Can you tell us about any sacrifices you’ve made? Honestly, nothing feels like a sacrifice. Lots of hard work and sleepless nights, but it's all completely worth it to know I’m building something of my own. Hard work and sleepless nights come with the job of a producer anyway, so given that’s what I was doing previously, it's nothing I’m not used to. There’s also nothing else I’d rather be using my savings on. This feels like the “thing” I'm supposed to do.
Are there any mistakes you’ve learned from? So many mistakes. A few every single day! But the biggest lesson is to bring in experts when you’re truly over your head! Even if it seems like something you can’t afford, you can find a consultant in almost any field available to hire by the hour these days, so make sure you ask someone's advice if you’re lost or don’t know how to handle something.

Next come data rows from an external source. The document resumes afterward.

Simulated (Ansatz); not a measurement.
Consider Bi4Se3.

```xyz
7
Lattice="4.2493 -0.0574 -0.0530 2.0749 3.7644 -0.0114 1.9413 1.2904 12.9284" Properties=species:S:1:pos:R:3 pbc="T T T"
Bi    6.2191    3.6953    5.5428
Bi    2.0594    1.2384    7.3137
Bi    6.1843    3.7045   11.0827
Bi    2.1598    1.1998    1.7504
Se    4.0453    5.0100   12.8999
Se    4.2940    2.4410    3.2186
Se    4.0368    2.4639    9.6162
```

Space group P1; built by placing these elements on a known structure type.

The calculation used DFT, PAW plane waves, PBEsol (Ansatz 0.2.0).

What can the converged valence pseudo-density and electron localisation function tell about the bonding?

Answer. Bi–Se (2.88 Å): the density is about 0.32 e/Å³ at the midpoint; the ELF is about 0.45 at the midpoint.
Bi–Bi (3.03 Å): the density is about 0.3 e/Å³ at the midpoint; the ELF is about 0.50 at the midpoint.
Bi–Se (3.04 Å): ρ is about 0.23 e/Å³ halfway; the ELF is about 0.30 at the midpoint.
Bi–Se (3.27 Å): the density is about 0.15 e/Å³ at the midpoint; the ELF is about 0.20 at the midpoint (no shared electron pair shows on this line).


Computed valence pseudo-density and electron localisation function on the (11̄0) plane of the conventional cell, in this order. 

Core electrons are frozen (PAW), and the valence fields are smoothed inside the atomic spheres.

What have been your top three milestone moments so far? The first customer to purchase online who I didn’t know (or who wasn’t a friend of a friend)! The first major retailer to sign the brand (we just signed with a big French department store) First press mention - seeing the brand name in the Irish Times! (We only launched in January so these small steps are still huge to us!)
What advice would you give? The advice I’d give is to test your product as much as you can as early as possible. For example, bring prototypes to a trade show before manufacturing. Get real people’s opinions, people who aren’t your friends. They’ll be more brutal with you. Find out what real people think they’re worth, if they would ever buy them. (I didn’t do this by the way, but I should have!)